There’s a clear hunger among the Democratic base for a dramatic change in foreign policy. Four in five Democratic voters disapprove of Israel, while more than 90 percent oppose the Iran war. So it’s no surprise that candidates who firmly denounce war and refuse money from AIPAC, the powerful pro-Israel lobbying organization, are attracting support partly on that basis. Graham Platner, an antiwar and anti-genocide oyster farmer, is the presumptive Democratic nominee in Maine’s Senate race. In Michigan’s Democratic primary for Senate, Abdul Al-Sayed, a staunch Israel critic, is running neck and neck with Haley Stevens, a pro-Israel congresswoman, and state Senator Mallory McMorrow, who eventually came around to rejecting AIPAC and accusing Israel of genocide.
But the party leadership has not been meeting the moment. In late February, as Trump made daily threats to bomb Iran, Democrats on the House Foreign Affairs Committee reportedly tried to delay a vote on a war powers resolution. “The preferred outcome of many AIPAC-aligned Senate Democrats, according to a senior foreign policy aide to Senate Democratic Leader Chuck Schumer, is that Trump acts unilaterally, weakening Iran while absorbing the domestic backlash ahead of the midterms,” reported Capital & Empire’s Aída Chávez, who cites sources saying that House Minority Leader Hakeem Jeffries was not whipping votes for the resolution. Four days after that article, Trump launched his war.

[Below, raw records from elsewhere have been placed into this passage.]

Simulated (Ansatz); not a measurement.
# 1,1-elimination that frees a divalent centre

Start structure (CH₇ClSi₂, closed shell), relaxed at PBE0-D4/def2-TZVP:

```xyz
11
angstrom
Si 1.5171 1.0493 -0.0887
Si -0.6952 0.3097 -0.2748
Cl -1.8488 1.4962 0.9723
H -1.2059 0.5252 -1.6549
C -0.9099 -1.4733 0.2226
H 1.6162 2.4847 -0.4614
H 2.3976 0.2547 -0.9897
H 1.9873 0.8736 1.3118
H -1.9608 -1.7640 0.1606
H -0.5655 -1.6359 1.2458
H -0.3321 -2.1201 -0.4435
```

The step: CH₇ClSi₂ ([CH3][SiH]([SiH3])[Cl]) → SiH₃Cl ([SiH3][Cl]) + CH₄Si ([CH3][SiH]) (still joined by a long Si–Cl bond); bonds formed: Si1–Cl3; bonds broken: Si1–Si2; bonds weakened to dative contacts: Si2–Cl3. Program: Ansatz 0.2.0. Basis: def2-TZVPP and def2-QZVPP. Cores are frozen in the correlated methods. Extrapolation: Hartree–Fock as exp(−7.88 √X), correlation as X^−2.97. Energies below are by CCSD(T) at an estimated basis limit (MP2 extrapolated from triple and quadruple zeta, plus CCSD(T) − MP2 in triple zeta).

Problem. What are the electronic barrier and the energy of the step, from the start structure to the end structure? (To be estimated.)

Schumer and Jeffries have since criticized it, of course, and backed efforts to pass a war powers resolution. They might call this “leading from behind,” but it looks more like belatedly jumping on the bandwagon. After all, both of them were supportive of Trump’s bombing of Iran last summer. Several weeks prior, Schumer even taunted Trump for not bombing Iran hastily enough.